Your columnist, Thomas Elias, has a solution for sky-high California
housing prices ("Housing crunch driving young buyers from state,"
Source code: 20050311tza). Grant a five-year reduction in property
taxes for first-time buyers and adjust the home ownership exemption
for inflation from $7,000, set in 1974, to $80,000.
Elias totally misses the forest for the trees. Home prices are
outrageously high in coastal California areas because
environmentalists want them high, existing homeowners want them high,
and politicians want them high. Of the co-conspirators, only
politicians -- through the magic of "wealth zoning" -- have the power
to make them high and keep them high.
Oh yeah, I know, politicians wring their hands and gnash their teeth
over the lack of affordability, but you have to know the First Rule of
Politics: Watch how a politician votes, not what he says. Most
politicians work seven days a week, 24 hours a day to raise the cost
of housing and then spend one day a year (Affordable Housing Hearing
Day) bemoaning the high cost of housing for which they are personally
responsible.
What did 18 city councils and the Board of Supervisors think would
happen to housing prices when they zoned 172,000 acres (by adopting
the Multiple Species Conservation Plan) off limits to home
construction, bringing the total county land owned by the government
to over 61 percent? What do they think will happen when the county's
2020 Plan is implemented, further reducing home sites? They all were
taught the law of supply and demand in school, but do they really
think they can rescind it by passing another law?
They might just as well pass an ordinance that water must run uphill.

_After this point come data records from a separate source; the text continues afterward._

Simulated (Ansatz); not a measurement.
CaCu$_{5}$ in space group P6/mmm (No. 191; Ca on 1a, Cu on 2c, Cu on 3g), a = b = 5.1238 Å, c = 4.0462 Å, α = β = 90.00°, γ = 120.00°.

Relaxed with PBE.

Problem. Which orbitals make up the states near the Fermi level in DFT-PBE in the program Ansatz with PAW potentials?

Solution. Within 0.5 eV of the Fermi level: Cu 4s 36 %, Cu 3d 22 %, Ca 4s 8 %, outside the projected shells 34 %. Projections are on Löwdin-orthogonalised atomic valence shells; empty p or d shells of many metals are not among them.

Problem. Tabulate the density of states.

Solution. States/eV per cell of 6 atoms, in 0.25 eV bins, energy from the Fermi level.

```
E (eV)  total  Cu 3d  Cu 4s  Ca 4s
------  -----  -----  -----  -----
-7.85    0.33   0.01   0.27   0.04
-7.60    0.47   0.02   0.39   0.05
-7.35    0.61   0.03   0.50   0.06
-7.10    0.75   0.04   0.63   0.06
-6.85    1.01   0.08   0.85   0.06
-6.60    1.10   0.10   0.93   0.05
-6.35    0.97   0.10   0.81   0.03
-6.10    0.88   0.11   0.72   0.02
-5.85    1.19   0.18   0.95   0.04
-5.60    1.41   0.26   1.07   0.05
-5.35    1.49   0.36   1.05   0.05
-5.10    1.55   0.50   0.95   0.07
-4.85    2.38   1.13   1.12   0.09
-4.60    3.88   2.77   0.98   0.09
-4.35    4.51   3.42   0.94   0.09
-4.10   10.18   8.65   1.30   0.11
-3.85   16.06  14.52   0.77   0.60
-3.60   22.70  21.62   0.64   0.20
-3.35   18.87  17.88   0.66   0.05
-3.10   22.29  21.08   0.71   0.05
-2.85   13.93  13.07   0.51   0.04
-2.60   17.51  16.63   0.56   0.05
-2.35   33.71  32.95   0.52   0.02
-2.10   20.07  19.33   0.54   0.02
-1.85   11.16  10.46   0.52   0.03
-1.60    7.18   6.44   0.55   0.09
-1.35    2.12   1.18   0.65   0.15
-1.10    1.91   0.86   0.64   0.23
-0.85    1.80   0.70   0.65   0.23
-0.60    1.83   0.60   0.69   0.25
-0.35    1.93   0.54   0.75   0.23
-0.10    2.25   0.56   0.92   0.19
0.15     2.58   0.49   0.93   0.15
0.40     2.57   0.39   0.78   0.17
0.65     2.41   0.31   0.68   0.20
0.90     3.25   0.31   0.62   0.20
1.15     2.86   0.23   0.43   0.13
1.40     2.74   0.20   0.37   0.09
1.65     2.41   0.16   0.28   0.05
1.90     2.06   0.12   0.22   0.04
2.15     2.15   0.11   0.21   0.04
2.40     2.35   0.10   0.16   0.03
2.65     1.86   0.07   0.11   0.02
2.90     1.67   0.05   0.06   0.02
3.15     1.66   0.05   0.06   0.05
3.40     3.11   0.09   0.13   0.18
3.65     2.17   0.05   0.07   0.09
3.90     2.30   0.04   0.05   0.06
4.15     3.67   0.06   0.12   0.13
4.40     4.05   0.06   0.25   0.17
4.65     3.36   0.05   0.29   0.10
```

Previously, The Daily Transcript reported Santee's Fanita Ranch
was originally planned for 14,000 homes (about the d ensity of west
Clairemont). Last month Fanita was approved for less than 2,000, a
slight reduction of 86 percent, or 12,000 homes. Does anyone believe
that reducing the supply of housing by 12,000 units won't affect the
price of homes?
It seems awfully stupid for politicians to keep raising prices, then
subsidize them.
Mr. Elias, all that's needed to make housing more affordable is to
renounce wealth zoning and reinstate the land use policies in effect
in 1974, when some our most beautiful subdivisions were built.